We may not know the meaning of life, but we’re getting closer to figuring out what it’s made of. The answer to our huge questions starts small: particle physics.
Pull back layer after layer, channel a lot of energy into the search, and take care to leave things as they were in the past; with that, answers begin to reveal themselves, like wriggling bugs beneath a long-forgotten rock. And a lucky seven years after discovering another metaphorical bug, Northeastern physics professors Emanuela Barberis and Toyoko Orimoto are gearing up to convene the people who are searching for more.

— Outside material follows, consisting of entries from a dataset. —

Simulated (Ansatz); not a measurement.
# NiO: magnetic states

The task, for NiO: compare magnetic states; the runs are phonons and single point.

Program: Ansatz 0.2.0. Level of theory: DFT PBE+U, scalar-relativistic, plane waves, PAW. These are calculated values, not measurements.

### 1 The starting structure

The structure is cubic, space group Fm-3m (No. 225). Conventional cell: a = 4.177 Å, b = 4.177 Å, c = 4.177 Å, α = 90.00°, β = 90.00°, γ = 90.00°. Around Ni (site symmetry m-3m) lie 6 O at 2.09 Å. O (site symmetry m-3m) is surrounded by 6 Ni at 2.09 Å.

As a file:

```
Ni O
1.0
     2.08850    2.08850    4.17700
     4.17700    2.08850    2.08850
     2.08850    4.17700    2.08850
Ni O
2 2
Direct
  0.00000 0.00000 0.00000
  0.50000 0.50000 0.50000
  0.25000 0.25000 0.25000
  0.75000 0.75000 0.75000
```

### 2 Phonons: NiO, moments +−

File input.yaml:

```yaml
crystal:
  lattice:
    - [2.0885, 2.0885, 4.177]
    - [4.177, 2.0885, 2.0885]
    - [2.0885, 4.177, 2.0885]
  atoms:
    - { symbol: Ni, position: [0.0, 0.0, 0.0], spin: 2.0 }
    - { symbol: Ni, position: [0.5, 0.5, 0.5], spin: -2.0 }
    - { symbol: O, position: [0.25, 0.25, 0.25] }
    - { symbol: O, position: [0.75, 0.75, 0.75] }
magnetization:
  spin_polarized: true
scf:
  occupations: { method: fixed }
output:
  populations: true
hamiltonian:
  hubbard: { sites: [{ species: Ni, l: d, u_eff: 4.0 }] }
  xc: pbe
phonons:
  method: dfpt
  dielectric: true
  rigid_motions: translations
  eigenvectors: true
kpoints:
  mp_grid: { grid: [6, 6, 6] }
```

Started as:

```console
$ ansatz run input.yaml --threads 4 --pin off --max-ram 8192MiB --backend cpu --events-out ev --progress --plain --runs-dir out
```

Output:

Since the mid-twentieth century, particle physics experiments have fleshed out the Standard Model, which outlines the components of matter—particles like protons and electrons—and how these pieces interact with one another—like photons conferring the electromagnetic force, which holds together atoms.
The Standard Model is, as Barberis says, “the Lego block set of our universe.” And, freshly discovered in 2012, a particle called the Higgs boson completes this set.
Inside CERN, a research organization that runs the biggest particle physics lab on earth, a massive machine called the Large Hadron Collider had been hurling particles at one another, letting them smash together, and measuring such things as their momentum and energy levels.
Over the years, these extreme conditions produced observable results, like the electrical charge of certain particles, which physicists could then plug into the Standard Model. By doing this, physicists began to learn about the ingredients of our universe, even ones that only existed for an instant, long before we were there to observe them.
“We recreate conditions that are very close to the Big Bang,” Barberis says. “We produce particles that are not abundant in nature nowadays.”
But Barberis, Orimoto, and their fellow physicists—including Northeastern’s George Alverson, Darien Wood, and Louise Skinnari, all of whom now work on the Compact Muon Solenoid experiment at CERN—keep pushing on, since there are only more questions to answer.
For example, the Standard Model doesn’t account for gravity, an observable force but one that’s hard to describe at a smaller-than-an-atom level. And then there’s dark matter and dark energy, which are a big part of the universe, says Orimoto.
“The Standard Model only describes a small fraction of the universe we know,” she says.
To tap into these still-unexplained phenomena, particle physicists need new strategies, new ideas, and new plans. And, of course, a machine that collides a billion particles every second—at nearly the speed of light—needs a break. For this reason, in November 2018, the Large Hadron Collider was shut down for a breather.
“We are upgrading the experimental apparatus because this experiment is running for…” begins Barberis.
“Decades,” finishes Orimoto.
“To 2035, at least,” Barberis says. “So every now and then we upgrade.”
Scientists welcome these shutdowns, too, since constant, large-scale tests generate lots of data that then needs to be analyzed and discussed. Every two years, they come together at a conference: the Meeting of the Division of Particles & Fields of the American Physical Society. This year, Barberis and Orimoto are your co-hosts. And Northeastern is your home base.
Attendees will hail from not only American labs and research universities but the Chinese Academy of Sciences, Justus Liebig University Giessen, and Universidad Nacional de Colombia. The five days of talks and discussions, punctuated with plenty of coffee breaks, will also tackle challenges like diversity in physics and scientists’ efforts to communicate their findings to the public.
There will also be a lecture open to the public, a cornerstone of each conference. This year’s lecture, delivered by Dr. Katie Mack, will address dark matter (even though such a topic can’t be anywhere near sufficiently covered).
Like a field welcoming a new seed after a season of growing a familiar one, or your skin drinking up a face mask after a week of constant cosmetics, sometimes world-class physics instruments need a break from figuring out what the universe is made of. And, in a way, this is when the real work begins.
“We have some breathing time,” says Orimoto, “but it doesn’t mean we’re taking a break.”